Republicans: "The Iraq war is central to the greater fight against terrorism."
And the Democrats latch on: "The Iraq war detracts from the greater fight against terrorism."
So there you go. Iraq and the fight against terrorism -- together once again. And the only thing the American people will hear over and over and over again is: "Iraq and the war on terror... Iraq and the war on terror... Iraq and the war on terror..." The details are easily clouded and thus relatively inconsequential.

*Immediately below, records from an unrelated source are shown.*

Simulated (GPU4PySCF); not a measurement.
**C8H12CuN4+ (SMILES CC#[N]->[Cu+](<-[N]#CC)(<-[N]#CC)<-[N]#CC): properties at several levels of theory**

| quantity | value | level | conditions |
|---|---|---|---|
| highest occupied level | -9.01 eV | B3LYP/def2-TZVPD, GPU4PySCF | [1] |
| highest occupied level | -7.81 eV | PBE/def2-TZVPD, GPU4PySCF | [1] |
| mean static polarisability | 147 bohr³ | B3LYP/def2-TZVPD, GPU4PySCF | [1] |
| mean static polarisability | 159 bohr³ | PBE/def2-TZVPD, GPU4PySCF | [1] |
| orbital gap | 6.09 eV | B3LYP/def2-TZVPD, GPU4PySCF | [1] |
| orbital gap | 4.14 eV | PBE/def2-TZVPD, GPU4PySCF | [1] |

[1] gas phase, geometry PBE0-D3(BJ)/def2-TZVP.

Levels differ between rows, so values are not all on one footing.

This plays perfectly into the overall issue of 'fighting terrorism', the falsely perceived strength of Republicans. And it will be the defining debate for this election cycle. More importantly, Monsieur Rove will continue with his long-time, frightfully successful strategy of taking his opponent's strength (in this case, the Republican's failure in Iraq) and driving it straight through their political heart (In this case, reframing the Iraq War as the central beam supporting the greater "War on Terror".)
And the Democrats are obliging them by jumping right on board. Of course Dems think they're setting the stage by attacking the Republican's weak spot (Iraq) but instead, they are highlighting and accentuating the Republican frame that the United States is in 'constant peril' and a 'critical state of danger' from various, innumerable, faceless, international 'Islamo-facist' bedevilers.
In short, the Dems are supporting the frame that makes the Republican fear-mongering so damn effective in coercing the American electorate.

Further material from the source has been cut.